Pyschic Detective Yakumo is a show that should be a lot better than it actually is. I really enjoy watching this show but know that if asked I wouldn’t recommend it as a must watch. It’s the odd curiosity piece that you recommend to someone who claims they’ve seen it all and you know they have a thing for psychic detectives.

However much like Kiznaiver and several other anime that have had pretty cool premises and established plots I am curious about, Yakumo never really capitalises on its strengths and the lacklustre conclusion does little to really leave you feeling all that keen on jumping back into a rewatch.

Psychic Detective Yakumo - follow the little ghost girl.

So let’s start with the concept.

It’s fantastic. Yakumo sees the spirits of the dead and they aren’t monsters or overly chatty, sarcastic guys reeling off one-liners for comedic effect.  They aren’t, for the most part, particularly concerned with the living at all and a lot of their interactions are incidental or are acts of convenience (living people in wrong place at wrong time).

And Yakumo, while he can see these ghosts and talk with them, isn’t particularly keen to do so (due to a general apathy about life in general) and he isn’t a ghost buster or super-powered human. He can see ghosts but unless they choose to move on, there isn’t a whole lot he can do about them.

The way the show treats life, death, and the spirits of the dead is generally very respectful and it is all constructed in a very matter-of-fact manner. It isn’t trying to sensationalize the hauntings and it doesn’t try to tug your heart-strings for the sake of a cheap emotional rise.

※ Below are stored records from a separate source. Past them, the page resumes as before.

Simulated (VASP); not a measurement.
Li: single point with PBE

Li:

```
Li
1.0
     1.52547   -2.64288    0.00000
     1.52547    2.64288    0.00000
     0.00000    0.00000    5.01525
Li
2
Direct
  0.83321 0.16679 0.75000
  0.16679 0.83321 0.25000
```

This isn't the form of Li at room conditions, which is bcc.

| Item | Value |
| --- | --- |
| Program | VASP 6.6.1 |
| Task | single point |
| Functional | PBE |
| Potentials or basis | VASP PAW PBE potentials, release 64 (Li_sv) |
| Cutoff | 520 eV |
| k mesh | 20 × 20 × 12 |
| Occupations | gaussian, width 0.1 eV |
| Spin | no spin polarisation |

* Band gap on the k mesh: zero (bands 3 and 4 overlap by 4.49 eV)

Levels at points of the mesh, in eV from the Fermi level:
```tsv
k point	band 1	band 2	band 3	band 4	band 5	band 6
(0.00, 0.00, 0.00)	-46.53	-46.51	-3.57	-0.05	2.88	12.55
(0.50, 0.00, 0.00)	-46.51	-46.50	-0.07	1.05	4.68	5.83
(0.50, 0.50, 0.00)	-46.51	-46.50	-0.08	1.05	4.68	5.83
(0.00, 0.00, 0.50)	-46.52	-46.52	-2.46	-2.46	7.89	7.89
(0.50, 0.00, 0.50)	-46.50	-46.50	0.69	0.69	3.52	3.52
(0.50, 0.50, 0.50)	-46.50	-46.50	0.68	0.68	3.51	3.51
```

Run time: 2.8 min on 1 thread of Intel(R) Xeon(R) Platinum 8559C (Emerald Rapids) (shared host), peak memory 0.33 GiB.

While there is a clear message in the show about the value of life and living, death is not seen as the ultimate tragedy either. Characters confront death (both natural and unnatural) almost every episode and it seldom feels cheap.

As a character, Yakumo is interesting. Yeah, he has the typical tragic childhood and absent parents of anime protagonists everywhere and he has the lazy and disconnected attitude toward things that is becoming more and more common amongst anime protagonists (social disconnect is becoming a much bigger issue after all), but he feels like a real character in the way he slowly responds to Haruka and the Gotou and the other characters who try to draw him out of his shell.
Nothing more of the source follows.